Harlan Levey Projects 1080
08/09/2022 from 18:00until 17/12/2022 - 12:00
8 Sep
Harlan Levey Projects 1080
65 Rue Isidoor Teirlinckstraat
1080  Brussels
Belgium

Central to the exhibition are two portraits: One of Sue and another of Tom, one, which shows a young woman aging, the other expresses a young man searching for his voice as she does. The portrait of Sue consists of a 7 Volume Letter Book called "ALL MY
LOVE ALWAYS NO MATTER WHAT", which illustrates every written or taped record of Susan Robinson's voice. The portrait of Tom is called "SAD YOUNG MAN ON A TRAIN" and consists of 107 paintings created between 1992 - 2002 just prior to Sue's death. When combined, they produce an overarching portrait of filial love, grief, joy and
existential crisis. The exhibition also features the first painting TR Ericsson has made since 2002.
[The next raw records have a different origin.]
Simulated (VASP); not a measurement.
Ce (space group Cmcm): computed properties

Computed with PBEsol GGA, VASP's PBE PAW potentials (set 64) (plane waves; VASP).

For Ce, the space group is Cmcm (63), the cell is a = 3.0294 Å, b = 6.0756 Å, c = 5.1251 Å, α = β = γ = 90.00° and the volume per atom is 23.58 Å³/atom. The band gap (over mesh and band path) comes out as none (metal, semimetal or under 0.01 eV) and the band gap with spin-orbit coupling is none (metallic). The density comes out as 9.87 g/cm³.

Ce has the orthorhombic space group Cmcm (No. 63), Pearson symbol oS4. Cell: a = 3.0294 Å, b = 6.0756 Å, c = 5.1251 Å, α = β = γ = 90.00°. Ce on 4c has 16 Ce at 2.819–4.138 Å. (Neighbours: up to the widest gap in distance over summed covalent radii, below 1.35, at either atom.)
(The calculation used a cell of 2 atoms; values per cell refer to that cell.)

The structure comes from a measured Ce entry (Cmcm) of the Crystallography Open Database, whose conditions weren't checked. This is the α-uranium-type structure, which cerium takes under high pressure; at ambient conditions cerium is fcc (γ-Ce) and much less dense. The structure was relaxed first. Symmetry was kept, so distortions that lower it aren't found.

ALL MY LOVE ALWAYS NO MATTER WHAT
All My Love Always No Matter What is a seven-volume book collection of letters written by the artist's mother, Sue, to her only son, Tom (TR Ericsson). It took nearly twenty years and numerous other projects for the artist to finally gather this material into a singular work. What emerges in this now complete collection of letters, is a vibrant but at times tortured individual who though struggling with a variety of abuses and addictions
was still capable of great wit and humor and love: a portrait far more revealing than the image of an unknowable face. The seven volumes, mostly in her own words, chart a slow descent from her early years as a young wife and new mother to a lonely isolated figure with less and less to live for. The artist has painstakingly assembled each book with a
loving thoroughness that avoids interpretation or explanation, instead it's his mother's voice alone that is driving the narrative. In volumes 1 - 5 all the remaining typed or handwritten texts had to be digitally reproduced in rigorous detail to the exact scale of the original correspondence and then organized into a chronological timeline. Volumes 6 and 7 have audio and video components embedded in cut out pages inside the books along with a complete transcription of each recording. A profuse and disorderly jumble of original audio recordings including countless answering machine messages had to be observantly arranged into the same dated chronology as the letters. This slow and methodical process led the artist to many surprising discoveries, including his mother's
final recorded message to him just days before her death.

SAD YOUNG MAN ON A TRAIN
Sad Young Man on a Train consists of 107 oil paintings, painted by TR Ericsson between 1992 and 2002. For the then young artist, the end of the 20th century was a turbulent decade full of movement, experimentation and anxiety. In 2002, Ericsson turned 30 and
stopped painting. His mother died the following year. The loss changed the course of his life and practice. These paintings were stored away in the attic of his summer home in Painesville, Ohio, unseen and rarely thought of until the summer of 2021 when for the first time they were all hung together. What emerged was a kind of self-portrait and time capsule; a youth on the move, inspired, questioning, forging an identity. Impossible to know then and extremely evident now, these set the foundations for his epic mixed-media project "Crackle & Drag," which he has been expanding on since 2003. The title of the work, Sad Young Man on a Train, is taken from Marcel Duchamp's 1911-12 painting which he identified as a self-portrait. The painting is a cubistic one, which depicts a fragmented figure in motion on a moving train. Time, though seemingly rigid, appears malleable and abstracted: the young man, a self in motion on a train in motion. For Ericsson the many potent metaphors and conceptual games in Duchamp's painting become personalized and contemporary, recognizing how an older artist may look back with clarity, sympathy, and even gratitude for the energy it took to make the inward and existential motions required to grapple with the external forces that had surrounded his youth. As time trips over itself, the gesture of gathering these early works all together again is much more than a merely matured acknowledgment of how the past weaves into the present in unexpected ways. It accounts for the complexity of a sum when each part has its own value and has its own meaning. Meaning, which changes over time.